Scientists at IBM, Cambridge, Mass., the University of Liverpool, U.K., and the University of Southampton, U.K., have developed an algorithm that could vastly reduce the time and cost of running engineering, materials chemistry and new drug discovery simulations.
The algorithm works by intelligently selecting which simulations are worth running, and then focuses resources on them.
A report in Science Advances explains how the researchers used their method to quickly identify novel materials for gas storage. It saved 500,000 central processing unit hours (CPUh) over traditional simulation methods.
On the face of it, combining machine learning and virtual computational screening should produce a powerful means for discovering new functional organic materials.
However, while this is true for calculating thermodynamic stability and the associated functional properties of candidate materials, tackling a broader range of problems remains difficult, caution the authors. A big hurdle, they say, is the prohibitive computational expense of accurately calculating energies and properties for every candidate material to be screened.
Especially difficult is the a priori design of functional molecular organic crystals with desirable materials properties. Unlike framework-based crystals such as zeolites and metal organic frameworks, molecular crystals rarely obey the kind of simple geometric principles that can be exploited for rational design.

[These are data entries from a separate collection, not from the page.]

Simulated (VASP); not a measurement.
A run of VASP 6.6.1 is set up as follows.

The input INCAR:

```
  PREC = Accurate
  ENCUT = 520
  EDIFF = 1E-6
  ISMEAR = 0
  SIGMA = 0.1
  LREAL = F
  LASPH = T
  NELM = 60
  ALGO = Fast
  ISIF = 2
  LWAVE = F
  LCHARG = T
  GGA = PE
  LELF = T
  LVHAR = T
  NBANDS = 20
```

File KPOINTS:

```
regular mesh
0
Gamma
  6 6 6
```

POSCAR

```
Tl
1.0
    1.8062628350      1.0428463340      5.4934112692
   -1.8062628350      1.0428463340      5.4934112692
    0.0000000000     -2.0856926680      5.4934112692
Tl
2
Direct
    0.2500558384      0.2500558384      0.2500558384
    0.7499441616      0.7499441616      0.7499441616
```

“Even very small changes to molecular structure can have marked effects on crystal packing and, hence, the resultant solid-state properties. Molecular crystal packing is often dictated by weak, competing intermolecular interactions. Hence, the a priori design of materials with predetermined, desirable properties requires a more subtle approach than for materials where structure (and hence function) can be ‘built-in’ through the use of intuitive bonding rules, such as adherence to known framework topologies or other geometric bonding principles,” they write.
One tool for virtual screening candidate organic molecules for desirable properties such as natural gas storage capacity is an energy-structure-function (ESF) map. Such maps pair lattice energy and function to show if a particular molecule has the desired properties. This information can help guide an experimental campaign.
However, the authors note that while this is an effective strategy, ESF map generation can be computationally intensive. The methane storage predictions carried out in this project, for example, took around 800,000 CPUh to compute an ESF map for just one molecule under investigation.
Of course, the cost of creating ESF maps grows as the molecules of interest become more computationally expensive and the number of candidate structures increases. Porous materials pose even more challenges because the energy range that includes all observable crystal structures is extended by solvent templating and sometimes by multiple components such as co-crystals.
“To overcome these, we have packed all of our algorithmic advances into a simple service called IBM Bayesian Optimization (IBO), which means that users can easily get the value from using these algorithms without themselves having to become Bayesian optimization experts,” the authors explain. In general, IBO answers the question: “With what I know now, what should I do next so that I get the best overall result in the future?”
Two main challenges remain, however.
“Being able to work in complex situations without passing that complexity to the user is a key facet of IBO’s application processing interface design. One such example is explainable AI [artificial intelligence] techniques to help the user understand why the algorithm is asking them to do certain actions or experiments,” says Kirk E. Jordan, IBM engineer and executive in the company’s research division’s data centric solutions center.
Another is handling data from multiple sources.
“Being able to take in many different pieces of information is still a challenge. … the authors address one part of this by allowing each property to have its own model. They are now working on a method which allows them to choose between different ways of testing the same hypothesis (which might have different costs or accuracies) in real time and [fusing it] into a single model, which means maximal usage of the available information. Initial results … are promising, so keep your eyes peeled for a publication soon,” adds Edward O. Pyzer-Knapp, research lead, AI enriched modelling and simulation and visiting professor of industrially applied AI at the University of Liverpool.